We each have our own, individual lucky numbers. It’s usually tied to our birthdays or a significant date. But one number is considered ubiquitous in being generally a lucky number. The humble number seven is a prime number, just one of five in the base 10 counting system. Why is it considered so lucky? And how is it considered lucky?
Number Seven in Modern Culture
Number seven has permeated our culture more than we might realise. “Listicle” type web articles often use the number seven. It doesn’t have the roundness of 5 or 10, but something about the number makes this type of article very popular. Perhaps it is because of some of the following reasons. It appears so often in popular and ancient culture, and not always in a good sense. It is, however, always prominent in one way or another.
In Ancient Britain
It seems that the number seven was a popular lucky number in Ireland as far as the British Isles were concerned. The epic hero Cúchulainn finds the number seven crops up in every aspect of his life. He receives his first weapon at age seven and fights in his first battle. At his death, his son is seven years old. That’s not all though; Cúchulainn has seven fingers on each hand and seven toes on each foot. It is also claimed (bizarrely) that he has seven pupils in each eye!
In Japanese Culture
The most compelling reason for the idea that lucky seven originated outside of Europe, are the seven ancient gods of Japan. The Seven Lucky Gods of Hotei, Jurōjin, Fukurokuju, Bishamonten, Benzaiten, Daikokuten of Ebisu are believed to have come from ancient Hindu gods, from Taoism and from Buddhism. That is an enormous geographical area from take influence. As Europe interacted with these cultures in the ancient world, it’s also possible that Europe originally got their ideas from the Far East.

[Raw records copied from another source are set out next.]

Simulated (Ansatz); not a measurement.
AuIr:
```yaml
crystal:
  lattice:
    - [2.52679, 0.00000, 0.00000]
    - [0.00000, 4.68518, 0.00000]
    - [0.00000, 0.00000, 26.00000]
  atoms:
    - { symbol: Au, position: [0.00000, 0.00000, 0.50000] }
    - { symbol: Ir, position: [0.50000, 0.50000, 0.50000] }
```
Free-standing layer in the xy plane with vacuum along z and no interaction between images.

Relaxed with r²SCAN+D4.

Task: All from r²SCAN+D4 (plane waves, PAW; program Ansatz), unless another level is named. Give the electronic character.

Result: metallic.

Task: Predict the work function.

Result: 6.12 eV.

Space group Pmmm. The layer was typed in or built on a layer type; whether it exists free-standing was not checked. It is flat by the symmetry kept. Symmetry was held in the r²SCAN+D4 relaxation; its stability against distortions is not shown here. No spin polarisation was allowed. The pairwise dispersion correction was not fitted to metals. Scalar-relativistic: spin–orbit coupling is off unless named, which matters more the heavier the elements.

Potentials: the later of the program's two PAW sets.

The number seven repeats itself in Christian scripture. God is said to have created the world in just seven days. Prior to the flood, Noah is commanded to bring seven pairs of every “clean” animal onto the Ark. Jericho’s walls fell on the seventh day and there are Seven Pillars in the House of Wisdom. In the New Testament, Jesus drove seven demons out of Mary Magdalene. Yet in amongst all this, the number seven is not just a positive symbol. There are seven deadly sins, for example and many curses are repeated seven-fold.
As an Abrahamic religion, we should not be surprised that we also see the use of seven in Islamic belief. The world has seven layers and the heavens are also seven in number (echoing the seven heavens seen elsewhere). Similarly, there are also seven layers to hell as there are in Judaism and Christianity. This is much less surprising compared to the Far East considering the geographic area of origin for Islam, Judaism and Christianity all being roughly the same.
Perhaps adopting some elements of Far East mysticism, some elements of Christianity and ancient Europe, neo-pagans also celebrate seven as a “good” number. They believe there are seven chakra points on the body (this comes from Buddhism, Hinduism and Jainism but have been taking on board for some neo-pagan beliefs too).